Thursday, May 18, 2017

The Forests are Not Safe

The world’s forests are being degraded and lost at a staggering rate of 3.3 million hectares per year. While their steady destruction in many Asian countries continues apace, deforestation of the world’s largest tropical forest – the Amazon – increased 29 per cent from last year’s numbers. And some of the most precious ecosystems in Africa are threatened by oil, gas and mineral exploration and exploitation.

  Forests continue to be lost in many countries. Moreover, the degradation of forest quality further decreases the forests’ capacity to provide goods and services necessary for human survival. These losses will be more acutely felt as the demand for forest products steadily rises in the future.1.3 billion people are estimated to depend almost entirely on them for their livelihoods and 60 million indigenous peoples depend on forests for their subsistence. . 28 per cent of the total income of households living in or near forests come from forest and environmental income.

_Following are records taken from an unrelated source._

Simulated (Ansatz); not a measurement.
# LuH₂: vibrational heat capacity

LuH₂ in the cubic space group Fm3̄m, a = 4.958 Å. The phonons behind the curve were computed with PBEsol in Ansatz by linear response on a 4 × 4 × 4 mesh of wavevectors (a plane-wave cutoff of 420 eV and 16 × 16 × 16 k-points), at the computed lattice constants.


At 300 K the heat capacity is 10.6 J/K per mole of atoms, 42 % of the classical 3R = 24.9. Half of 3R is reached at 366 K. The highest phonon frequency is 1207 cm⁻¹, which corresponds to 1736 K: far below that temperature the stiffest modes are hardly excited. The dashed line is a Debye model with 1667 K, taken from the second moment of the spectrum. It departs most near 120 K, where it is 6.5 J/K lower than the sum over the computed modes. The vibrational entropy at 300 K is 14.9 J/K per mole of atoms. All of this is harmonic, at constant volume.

According to FAO’s Global Forest Resource Assessment in 2015, “the world’s ancient forests are in crisis–a staggering 80 per cent have already been destroyed or degraded and much of what remains is under threat from illegal and destructive logging.”

“Brazil is losing control over the destruction of its forests because of poor policy decisions and may now have difficulty reaching its climate agreement targets, “ Greenpeace said on Dec. 1, 2016. Data from the Deforestation Monitoring Program for the Legal Amazon indicated that 7989 km² of forest in the Amazon was destroyed between August 2015 and July 2016, the conservationist organisation reported. “This is the second consecutive year deforestation in the world’s largest tropical forest has increased, a direct result of the government’s lack of ambition in dealing with the challenge of curbing forest loss. It is the first time in 12 years there have been increases in deforestation two years in a row.”
Cristiane Mazzetti, Greenpeace Amazon Campaigner, warned that the increase in deforestation rates can be linked to signals from Brazil’s government that it will tolerate the destruction of the Amazon. “In recent years, public environmental protection policies in Brazil have weakened. For example, very few protected areas and Indigenous Lands have been created, and a new Forest Code was approved in 2012 that gives amnesty to those who committed illegal deforestation.” The illegal harvesting of timber, expansion of agribusiness and the conversion of forests into pasture are a few of the major drivers of deforestation, Mazzetti explained, adding that building large infrastructure projects, like hydroelectric plants, also stimulates land grabbing and speculation, leading to even more deforestation.
According to Greenpeace, deforestation is responsible for approximately 40 per cent of Brazil’s greenhouse gas (GHG) emissions. “With forest loss on the rise again, the country could find it difficult to fulfil its commitments under the Paris Agreement, recently signed and ratified by Brazil… It is estimated that the deforestation of 7989km² has released the equivalent of 586 million tons of carbon into the atmosphere—the same amount as eight years of emissions from all of the cars in Brazil.”
Kofi Annan, former UN secretary general and current chair of the Africa Progress Panel (APP), recently warned against the destruction of forests, which provide clean air and water, and local communities with food, shelter and livelihoods.
“Each day more forests are cleared, driven by multiple activities, from agriculture to infrastructure development, to the growing demand for wood and forest products, often made worse by illegal logging,” he said.
In his keynote address at the ‘Forests for the Future – New Forests for Africa’ conference in Accra, Ghana on 16 March, Kofi Annan said, “some of the world’s most precious ecosystems, such as the Virunga National Park in the Congo Basin, are threatened by oil, gas and mineral exploration and exploitation”.
Forests offer incredible impetus to the fight against climate change. “Forest restoration and reforestation in Africa can contribute to the global effort to tackle climate change and accelerate progress in achieving the Sustainable Development Goals,” said Annan, adding that “forest restoration of 350 million hectares could generate 170 billion dollars per year in net benefits from watershed protection, improved crop yields and forest products”.